By default, the crawler will respect robots data from robots.txt files, meta tags, and response headers. More information on the spec can be found at robotstxt.org.
Parsing robots data is done by the spatie/robots-txt package.
##Ignoring robots rules
You can disable all robots checks using the ignoreRobots method.
use Spatie\Crawler\Crawler;
Crawler::create('https://example.com')
->ignoreRobots()
->start();
You can re-enable robots checking after disabling it using the respectRobots method.
$crawler = Crawler::create('https://example.com')
->ignoreRobots();
$crawler->respectRobots();
##Accepting nofollow links
By default, the crawler will reject all links containing rel="nofollow". You can disable this check using the followNofollow method.
use Spatie\Crawler\Crawler;
Crawler::create('https://example.com')
->followNofollow()
->start();
You can re-enable nofollow rejection using the rejectNofollowLinks method.

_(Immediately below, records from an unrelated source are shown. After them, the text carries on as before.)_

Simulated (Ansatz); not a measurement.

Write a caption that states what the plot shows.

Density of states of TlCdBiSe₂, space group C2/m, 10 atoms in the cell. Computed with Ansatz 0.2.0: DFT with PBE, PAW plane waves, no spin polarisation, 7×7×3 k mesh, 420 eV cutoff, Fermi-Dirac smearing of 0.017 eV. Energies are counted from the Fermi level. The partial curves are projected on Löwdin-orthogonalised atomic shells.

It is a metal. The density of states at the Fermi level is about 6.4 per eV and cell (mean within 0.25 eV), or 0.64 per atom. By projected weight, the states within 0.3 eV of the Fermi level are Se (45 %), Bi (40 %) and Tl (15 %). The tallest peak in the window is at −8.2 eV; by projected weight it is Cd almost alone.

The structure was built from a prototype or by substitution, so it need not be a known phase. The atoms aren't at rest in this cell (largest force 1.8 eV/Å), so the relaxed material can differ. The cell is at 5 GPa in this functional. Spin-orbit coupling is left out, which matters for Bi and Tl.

$crawler = Crawler::create('https://example.com')
->followNofollow();
$crawler->rejectNofollowLinks();
##Custom user agent
The user agent is also used when checking robots.txt rules. When you set a custom user agent, robots.txt rules specific to that agent will be respected. For example, if your robots.txt contains:
User-agent: my-agent
Disallow: /
The crawler (when using my-agent as user agent) will not crawl any pages on the site.